| Subject: E.Timor: Nation builder to leave
foundations for success
Australian Financial review June 25, 2001
FEATURE
Nation builder to leave foundations for success
Geoffrey Barker
Sergio Vieira de Mello says emphatically, perhaps too emphatically,
that he is convinced East Timor's coming constituent assembly elections
will be free of violence despite the country's long history of political
violence.
But the UN supremo is not prepared to rely on verbal commitments made
to him by political party leaders in East Timor. He has ordered his top
administrators to help the 16 parties draft an agreed pact of national
unity ahead of the August 30 vote for the 88 constituent assembly seats.

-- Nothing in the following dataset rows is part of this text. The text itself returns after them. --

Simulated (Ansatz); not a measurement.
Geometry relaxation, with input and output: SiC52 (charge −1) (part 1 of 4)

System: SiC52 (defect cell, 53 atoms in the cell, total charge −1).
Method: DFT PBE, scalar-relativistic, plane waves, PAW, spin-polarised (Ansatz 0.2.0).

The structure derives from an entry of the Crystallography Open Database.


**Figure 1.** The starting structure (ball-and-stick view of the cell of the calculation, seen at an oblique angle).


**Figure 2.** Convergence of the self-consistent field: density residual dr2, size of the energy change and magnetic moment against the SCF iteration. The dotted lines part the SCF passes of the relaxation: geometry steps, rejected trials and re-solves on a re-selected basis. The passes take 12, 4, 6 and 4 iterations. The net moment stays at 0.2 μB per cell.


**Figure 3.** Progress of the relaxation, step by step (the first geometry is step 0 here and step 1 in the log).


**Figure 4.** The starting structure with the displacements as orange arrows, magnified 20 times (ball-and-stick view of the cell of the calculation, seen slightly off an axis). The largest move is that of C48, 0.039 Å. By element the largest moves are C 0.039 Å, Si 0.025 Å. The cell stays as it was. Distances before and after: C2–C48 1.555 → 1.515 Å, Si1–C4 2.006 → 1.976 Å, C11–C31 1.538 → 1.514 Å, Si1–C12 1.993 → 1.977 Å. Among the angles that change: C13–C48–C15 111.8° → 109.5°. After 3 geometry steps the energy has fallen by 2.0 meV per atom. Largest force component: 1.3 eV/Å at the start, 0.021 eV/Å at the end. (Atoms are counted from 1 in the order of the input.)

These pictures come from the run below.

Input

"It will be the most reassuring message that they can send to the
Timorese population. They commit themselves formally to certain basic
rules of behaviour and certain fundamental principles ... The people will
be reassured by the way in which this campaign will be organised and
led," de Mello says.
So he hopes. But de Mello also acknowledges that the East Timorese have
good reason for their anxiety about the looming election. "Their
history is a history of violence whenever major political challenges were
faced," he says.
The Brazilian UN official who is Special Representative of the
Secretary-General, Kofi Annan, and Transitional Administrator, has his
reputation riding on the coming elections and the subsequent
constitution-writing period leading to independence for East Timor late
this year or early next year.
Since late 1999 he has been in effect dictator of East Timor, albeit a
conscientiously consultative dictator, with full executive and legislative
authority over the emerging nation. He wants, needs, a smooth and peaceful
final exit from the shattered country he entered with his army of
peacekeepers and bureaucrats.
"It is the responsibility of the political forces of the country,
not UNTAET [United Nations Transitional Administration in East Timor], to
demonstrate to the people of East Timor, and I am convinced they will,
that this time will be different. All the political parties that I have
been dealing with ... have committed themselves time and again, to
respecting fundamental principles and values of multiparty democracy, and
the first one is to renounce violence once and for all in the pursuit of
political objectives," de Mello told The Australian Financial Review.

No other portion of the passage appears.